I realize that we've seen some more positive stats in housing over the past month, but what exactly makes home sellers think that we're all back to business as usual? A new report from Trulia.com today finds that a full one quarter of all properties on the market in August experienced at least one price cut while still on the market. What this tells me is that a huge number of sellers still don't have a handle on what their homes are really worth. Realtors continue to say that the only way to sell in today's market is to price aggressively. Unfortunately, many tell me their clients are still not listening.
According to Trulia, "the total value slashed off active listings now totals $27.8 billion." That's nearly $28 billion worth of overblown expectations. The report adds, "while home sellers in several cities are beginning to price more aggressively, and forgo the need for price reductions, many continue to ignore market conditions and over-price their homes."
The cities with the most price reductions include Boston, Milwaukee and Minneapolis, which are of course not usual suspect cities in California and Florida, i.e. the price crash capitals. I have a theory (of course I do). Sellers in the hardest hit states know that desperate times deserve desperate price reductions.

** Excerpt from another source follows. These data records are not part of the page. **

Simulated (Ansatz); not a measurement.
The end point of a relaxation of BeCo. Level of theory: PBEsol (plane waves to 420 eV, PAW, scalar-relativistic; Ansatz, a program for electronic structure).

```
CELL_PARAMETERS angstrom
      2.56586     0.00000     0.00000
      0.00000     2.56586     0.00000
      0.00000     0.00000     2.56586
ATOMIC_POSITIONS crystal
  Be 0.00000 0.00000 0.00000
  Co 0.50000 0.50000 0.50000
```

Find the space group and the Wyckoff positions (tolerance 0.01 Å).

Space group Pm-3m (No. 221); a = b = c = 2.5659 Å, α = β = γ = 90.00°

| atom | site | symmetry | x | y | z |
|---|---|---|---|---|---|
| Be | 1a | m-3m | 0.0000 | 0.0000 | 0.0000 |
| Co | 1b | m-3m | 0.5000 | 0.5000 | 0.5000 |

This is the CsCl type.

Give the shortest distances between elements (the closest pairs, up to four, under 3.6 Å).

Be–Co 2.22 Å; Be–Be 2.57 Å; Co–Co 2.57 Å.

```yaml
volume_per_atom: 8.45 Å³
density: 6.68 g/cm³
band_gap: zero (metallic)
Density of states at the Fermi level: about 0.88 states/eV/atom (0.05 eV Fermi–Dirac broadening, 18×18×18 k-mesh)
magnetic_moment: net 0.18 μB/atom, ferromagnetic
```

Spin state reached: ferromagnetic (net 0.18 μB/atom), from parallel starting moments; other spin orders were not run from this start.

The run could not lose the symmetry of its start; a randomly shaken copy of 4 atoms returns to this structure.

Is it just possible that the sellers in the other states - those that are reluctant to price aggressively - aren't as naive as they seem? Is it perhaps instead a hidden indicator that prices in these states are about to fall off a cliff, due to the fact that, as we saw in the RealtyTrac data yesterday, foreclosures in non-boom cities are starting to rise. We all know foreclosures bring down prices of neighboring homes. Sellers in these states may not be factoring in the bargain-priced distressed properties with which they are now suddenly competing.